As his four-year spell in California enters its final few matches, he is already looking out for where to take the Beckham Brand roadshow next.
The former England captain has just two MLS regular-season games, one last CONCACAF Champions League group fixture and the playoffs left before his highly lucrative contract at the Home Depot Center expires at the end of November. He may be 36 years old, but that will not stop Beckham from being in the market for another club—especially considering his very public ambition to play for Team GB at the London Olympics in 2012.
After all, he is still one of the most famous athletes on the planet, and if he can squeeze in an extra season or two before he finally calls it a day, then no doubt his bank manager would be a very happy man.
That is not to say he would offer nothing from a football perspective. This season has been his most productive since making the move stateside in 2007. In 25 league appearances thus far—matching his previous best-total set in 2008—he has claimed 15 assists and scored two goals of his own, making him responsible for a third of Galaxy's goals in this campaign.
The success of his stated mission to popularise Major League Soccer both in the U.S. and abroad—match attendance and television audiences have remained more or less constant since his arrival—can certainly point to his value on the field. After an unsteady first couple of years, Beckham has just helped Los Angeles to the top of the Western Conference for the third year running, and, in doing so, has claimed back-to-back Supporters' Shields.
The man who has won league titles at Manchester United and Real Madrid, lifted the Champions League and played in all of England's biggest matches over the past decade, also showed his big-game head when scoring his team's first penalty in the shootout to decide the 2009 MLS Cup—although Real Salt Lake ultimately prevailed on that day in Seattle.
Many will view Beckham's time in the U.S. as a personal failure if he cannot emulate what he did at Real Madrid by winning the championship in his fourth and final season with the Galaxy. However, whether he ends his stay in America with a winner's medal or not, there are sure to be plenty of offers for him in the pipeline.
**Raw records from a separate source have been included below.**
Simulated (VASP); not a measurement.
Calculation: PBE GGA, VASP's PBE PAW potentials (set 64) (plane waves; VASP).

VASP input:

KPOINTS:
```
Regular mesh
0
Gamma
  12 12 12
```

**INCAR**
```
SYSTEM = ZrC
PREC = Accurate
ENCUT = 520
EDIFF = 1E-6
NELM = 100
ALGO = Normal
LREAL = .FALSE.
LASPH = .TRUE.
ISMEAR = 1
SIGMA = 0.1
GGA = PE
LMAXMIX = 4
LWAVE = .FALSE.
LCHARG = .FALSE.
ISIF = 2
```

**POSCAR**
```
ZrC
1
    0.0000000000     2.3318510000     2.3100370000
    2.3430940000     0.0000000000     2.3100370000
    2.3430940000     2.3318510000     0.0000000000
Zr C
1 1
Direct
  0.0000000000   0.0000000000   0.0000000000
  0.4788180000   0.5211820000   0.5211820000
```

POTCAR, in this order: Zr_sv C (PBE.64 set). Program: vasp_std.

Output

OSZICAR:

Reports have circulated of Premier League duo Tottenham Hotspur and Queens Park Rangers and clubs in the booming leagues of Brazil and the Middle East registering their interest in the native of Leytonstone, East London, but, by far, the most enticing offer would seem to be that of PSG.
The French club could be described as nouveau riche, following their takeover by the Qatar Investment Authority back in May. The new owners soon flexed their financial muscle in the transfer window by spending around £80 million on talents such as the immensely promising duo of French striker Kevin Gameiro and Argentinian midfielder Javier Pastore—the latter player alone accounting for around half of PSG's summer outlay. As such, it is clear they have the spending power to appear on Beckham's radar.
Another key bargaining chip in PSG's favour is the presence of Leonardo as their sporting director. The Brazilian World Cup winner held the same role at Milan during Beckham's first loan spell at the San Siro, and was the manager during his second.
Last week, Beckham said of the man just six years his senior: "I had a good relationship with him when I was in Milan the first time and also when he was manager the second time. He's a great sporting director and a wonderful person. I'm flattered that he wants me to come join him and the team in Paris.
"There are great things happening in France at several clubs, but it's an exciting time for PSG," he added. "Leonardo joining them, the money the club has—it's an interesting club."
The mechanical whirring that could be heard in the background as that quote was being read is the sound of the Beckham media operation clicking into gear. Whereas he was coy about his desire to join Tottenham on loan while training with the London club at the start of the year, this time he has been quite open about a potential move to Paris.
He went on to say: "This [family] is the number-one priority, family comes first and where they are happy is where I stay, it's that simple."
While it would be patronising and lazy to make comments about his wife Victoria enjoying the couture outlets of the French capital, the opportunity to move to another of the world's great cities may well hold its appeal for the Beckhams, especially as their new base would be just a short hop from England.
Not only would this be good for the family, but there is also the added bonus of him being able to get himself back in the public eye in his homeland, with the Olympics on the horizon and his post-playing career in the back of his mind (Beckham has recently stated his desire to one day return to Manchester United as their sporting director, although that may not be a possibility until after Alex Ferguson has left the club).
How well he would cope with a move to one of Europe's upper-tier leagues is very much open to question. While Beckham has spoken of the general rise in the standard of the MLS over his time there, Ligue 1 would undoubtedly represent a step up in quality. His last match in Italy was more than 18 months ago, and he would be required to adjust as quickly as possible by arriving in the middle of the season.
One thing he would bring to the Parc des Princes in spades, however, is media attention. The signing of a bona fide superstar would certainly add an air of legitimacy to the PSG project and greatly raise the club's international profile.
Also, after such heavy investment in the summer (and possibly again in January), the current French league leaders could do with the extra shirt sales to help them balance the books by the time the first Financial Fair Play audits take place.
Paris Saint-Germain is a club with an interesting (if short) history, which Arsene Wenger once noted has all the ingredients to become a genuine European superpower one day. If PSG can convince Beckham to join them and handle his recruitment correctly, they can take a big step towards achieving that lofty but achievable aim.